How India’s Children are Mistreated at Orphanages

Saturday 12 August 2017

On the outside India's orphanages seem safe havens for India’s homeless street children. Secretly, orphanages are dens of cruelty to children, even though they, and other stakeholders, expect nothing but kindness. Exploitation, sexual and psychological violence, and abuse at child homes and orphanages is common. The mistreatment of children, a list of violations of child rights at orphanages in India, must be understood, so that solutions are identified. This is even more pressing as many of these orphanages enjoy the charity and kindness of India’s public-hearted citizens.

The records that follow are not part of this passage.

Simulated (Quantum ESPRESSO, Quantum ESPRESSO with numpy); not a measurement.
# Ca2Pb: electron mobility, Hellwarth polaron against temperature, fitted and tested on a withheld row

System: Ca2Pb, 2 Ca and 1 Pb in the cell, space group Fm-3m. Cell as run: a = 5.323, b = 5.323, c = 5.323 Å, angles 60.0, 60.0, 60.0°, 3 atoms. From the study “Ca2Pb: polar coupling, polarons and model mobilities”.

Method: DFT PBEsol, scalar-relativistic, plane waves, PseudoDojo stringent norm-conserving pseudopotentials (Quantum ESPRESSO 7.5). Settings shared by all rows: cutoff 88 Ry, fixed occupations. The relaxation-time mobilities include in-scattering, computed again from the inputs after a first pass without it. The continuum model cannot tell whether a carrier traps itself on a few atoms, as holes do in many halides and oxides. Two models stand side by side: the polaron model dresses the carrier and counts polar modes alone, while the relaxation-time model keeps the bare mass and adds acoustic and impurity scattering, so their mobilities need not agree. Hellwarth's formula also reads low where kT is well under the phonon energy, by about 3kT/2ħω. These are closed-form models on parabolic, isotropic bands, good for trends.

Abuse at orphanages and shelters

Year on year, scandals at Indian orphanages have revealed how children's homes are managed. Staff at India’s orphanages have even been implicated in criminal charges. In a culture of abuse, even older children learn to bully and assault the young. Children are sexually abused, beaten, and psychologically abused. This culture runs rampant in institutions, which are not supervised by any regulatory bodies, and therefore escape scrutiny. These orphanages also do not have any standardisation in quality of care. Attempts to address these issues is resisted, as privately-run ‘homes’ refuse to be registered with India’s 2000 Juvenile Justice Act.

Poor infrastructure

With such shocking lack of concern, it is not a surprise that there is minimal investment on infrastructure. Across reports submitted to the government, poor infrastructure are common. Poor lighting, cramped accommodation, regular violence as a means of discipline instead of proper child behavior methods are just some examples of poor infrastructure at orphanages.  This is all exacerbated by the Lack of well-trained, educated staff that treat helpless homeless children and their distinctive needs with empathy. 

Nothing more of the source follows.